Rather than using Cross Entropy Loss and one hot encoding for neural network classification tasks, if my model outputs a single scalar value and I use mean squared error loss what will happen?
-
What do you mean that the mode outputs a single scalar? What is the alternative? – Dave Feb 21 '24 at 03:05
-
Please explain whether (a) you have only two classes coded 0 and 1, and your output is a number between 0 and 1 that can be interpreted as a probability (in which case the MSE is the Brier score, and cross entropy is the log loss, and your question is a duplicate of this one), or (b) you have $n$ classes encoded $1$ to $n$, and your output is a number between $1$ and $n$ (in which case Zurienu's answer applies). – Stephan Kolassa Feb 21 '24 at 07:14
1 Answers
My answer to this is: It's terrible in most situations, and I wouldn't recommend it, except it the classes are values on an interval or ratio scale, or you have two classes.
First, I'll clarify some definitions and the answer will follow.
One-hot encoding is basically a function that takes a class index, say $i \in \{1, 2, 3, \ldots, k\}$, with $k$ being the number of different classes in your classification task, and returns a vector of only 0s except in the i-th position, where it's a 1. The goal is to encode the "belonging of a class" as a positional bit vector, instead of as a single integer. However, this vector could also be seen as a discrete probability distribution with all the probability put on the class the datum belongs to. I'll name this function $\mathcal{O}$, for One-hot encoding. So if $k=3$, then $\mathcal{O}(2) = [~0\quad 1\quad 0~]$.
On the other hand, cross-entropy is a function derived from a divergence function (similar but different to a distance function), and it aims to give a score to how "unlikely" a data from distribution Q would be seen from distribution P. So if $H$ is the cross entropy function: $$H(P, Q) := -\sum_{x} P(x) \cdot log(Q(x)).$$
In neural network (NN) classification tasks, you would use the cross-entropy function to penalize the output of your NN, namely a vector of size $k$. Say your NN is a function $\mathcal{N} : \mathbb{R}^m \to (0,1)^k$, with $m$ being the dimension/size of the input. Note that I mention that the output is in $(0,1)^k$, which is the space of all vectors with elements between 0 and 1, exclusively. You could achieve such output with a Softmax layer, etc.
Let's suppose also that we write a data pair as $(x_i, {\rm class}_j)$, where $x_i$ is the ith input datum and ${\rm class}_j$ is its associated class. The cross-entropy thus compares $\mathcal{O}({\rm class}_j)$ with $\mathcal{N}(x_i)$, comparing the probability distribution of "certainty of class $i$", to what could be considered an estimate of the probability distribution that $x_i$ is in each class, given by the NN.
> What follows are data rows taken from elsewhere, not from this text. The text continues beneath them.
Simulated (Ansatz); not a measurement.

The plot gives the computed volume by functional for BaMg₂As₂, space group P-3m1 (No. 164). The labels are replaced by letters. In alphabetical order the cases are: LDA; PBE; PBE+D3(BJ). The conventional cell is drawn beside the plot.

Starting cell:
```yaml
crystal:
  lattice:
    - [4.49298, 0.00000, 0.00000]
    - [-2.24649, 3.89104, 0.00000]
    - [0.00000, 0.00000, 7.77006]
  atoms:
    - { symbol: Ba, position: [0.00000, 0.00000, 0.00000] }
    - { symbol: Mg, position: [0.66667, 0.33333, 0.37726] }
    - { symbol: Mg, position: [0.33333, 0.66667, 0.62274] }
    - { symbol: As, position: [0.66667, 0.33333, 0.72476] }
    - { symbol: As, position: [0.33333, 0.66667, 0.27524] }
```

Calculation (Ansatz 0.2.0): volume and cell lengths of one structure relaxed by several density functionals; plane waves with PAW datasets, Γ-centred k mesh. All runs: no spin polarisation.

(And this approach is so intuitive, that it actually is equivalent to an estimation paradigm from Statistics, named Maximum Likelihood Estimation.)
But what would happen if, instead of comparing a vector output with the one-hot encoding, you let your neural network output a single real number and compare it with the class $i \in \{1, 2, 3, \ldots, k\}$? Well, if the output can be anywhere between -$\infty$ and $\infty$.. it makes little sense to compare, ... for example, 836.1 to the classes' numbers. If $k$ is 14 and current class output is 12, the squared error is $|12-839.1|^2 = 684~094.41$. It's certainly useful to minimize this value, so that the output of the NN is around the classes integers, but then... your NN can output values outside the classes' integers set. You need a rule to fit the value to a class, since we're doing classification.
If otherwise the output is strictly in the set of indices ($\mathcal{N} : \mathbb{R}^m \to \{1, 2, 3, \ldots, k\}$), then comparing the actual class with the output would end up comparing pairs like $\mathcal{N}(x_j)=3$ and ${\rm class}_j = 8$, thus penalizing the squared distance between numbers which... don't necessarily have any numerical meaning. Does the gap between class 3 and class 7 have the same numerical meaning as the difference between class 1 and class 5? If the answer is yes, then you aren't really doing classification (or more aptly said, you use a classification method on a regression problem disguised as a classification problem). It is so because the scale you use is on an interval or ratio scale, as I mentioned in the summarized answer.
So that's the first exception to using mean squared error (MSE) on a scalar for classification problem.
The other exception is if the class number is $k=2$, but I would suggest having your NN output a value between 0 and 1 instead of a real number (for stability, mostly). I can explain this suggestion in more details if anyone asks.
- 46